Our first morning began with what is becoming a tradition for us: scrambled eggs, bacon, pancakes and mimosas! After breakfast we ventured out (in separate cars) for a nice hike along Sagehen Creek Trail, just a few miles north of Truckee.
After the hike, we explored a couple of campgrounds in the area, as potential future destinations.
On our second day, Thursday, we drove the other direction along Highway 89, towards the north shore of Lake Tahoe. We stopped briefly at a roadside parking area to check out an old shack nestled among some aspen trees.
We continued on, past Lake Tahoe into Nevada, to Spooner Lake for a short hike around the lake’s perimeter.
On the way back from Spooner Lake, we stopped at beautiful Sand Harbor Beach along Lake Tahoe’s north shore. This location is very popular and often crowded during the warmer months. Fortunately for us, it was a little later in the afternoon and most of the people had already come and gone.
On Friday, our last full day, we had planned to stay at the campground. Around midday, I noticed an unusual number of fire and law enforcement vehicles gathering in the campground. Shortly afterward, a couple of police officers came over to the campsite and told me that we needed to evacuate the campground. A few spaces over, an individual had barricaded himself inside his RV and was threatening to turn on the propane. So, Claudia, Bruce and I headed over to a brewery for some lunch and cold beer. We stayed there a few hours, but still no indication that we could return to our campsites. We went back to the RV Park and learned the evacuation order was still in effect. We waited near the entrance for a few more hours until the “all clear” signal was delivered. No explosions. What an unusual way to end a camping trip.
Overall, my trailer performed well. I had some issues with the refrigerator. The first day or so it seemed to work fine, but suddenly it began to warm up. It was more drastic than just not cooling, it was actually getting very warm. I use two wireless temperature sensors to monitor the temps inside the freezer and fridge compartments. During the night, the outside temperature was 34°, the room temperature of my trailer was 44° and the freezer compartment was 56°. I knew this was a problem and turned off the refrigerator for the remainder of the trip. I had brought along an ice chest as a backup solution and put into service.

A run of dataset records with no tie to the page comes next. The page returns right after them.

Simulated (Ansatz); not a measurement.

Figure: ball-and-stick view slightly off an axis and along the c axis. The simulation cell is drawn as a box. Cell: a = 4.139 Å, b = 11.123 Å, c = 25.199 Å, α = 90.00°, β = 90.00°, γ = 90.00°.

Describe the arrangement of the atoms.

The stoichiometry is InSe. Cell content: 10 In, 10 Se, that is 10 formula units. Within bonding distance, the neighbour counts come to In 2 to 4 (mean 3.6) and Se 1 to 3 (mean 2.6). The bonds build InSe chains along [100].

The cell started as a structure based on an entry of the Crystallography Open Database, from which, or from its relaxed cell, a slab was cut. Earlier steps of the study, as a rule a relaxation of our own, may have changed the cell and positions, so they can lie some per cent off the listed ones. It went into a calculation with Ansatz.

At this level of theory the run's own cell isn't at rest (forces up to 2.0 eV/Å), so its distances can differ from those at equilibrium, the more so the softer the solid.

I knew I would be dealing with the malfunctioning refrigerator in the days ahead. I wasn’t surprised by the problem, the couple who sold me the trailer warned me that they had trouble with it; their solution was a Yeti cooler.
With the cold temperatures overnight, it was cold inside the trailer. I used a small ceramic heater for heat at night and my sleeping bag kept me toasty, as long as I stayed inside it and kept it zipped up.
Otherwise, no complaints on the trailer. We headed back home for more tinker-time!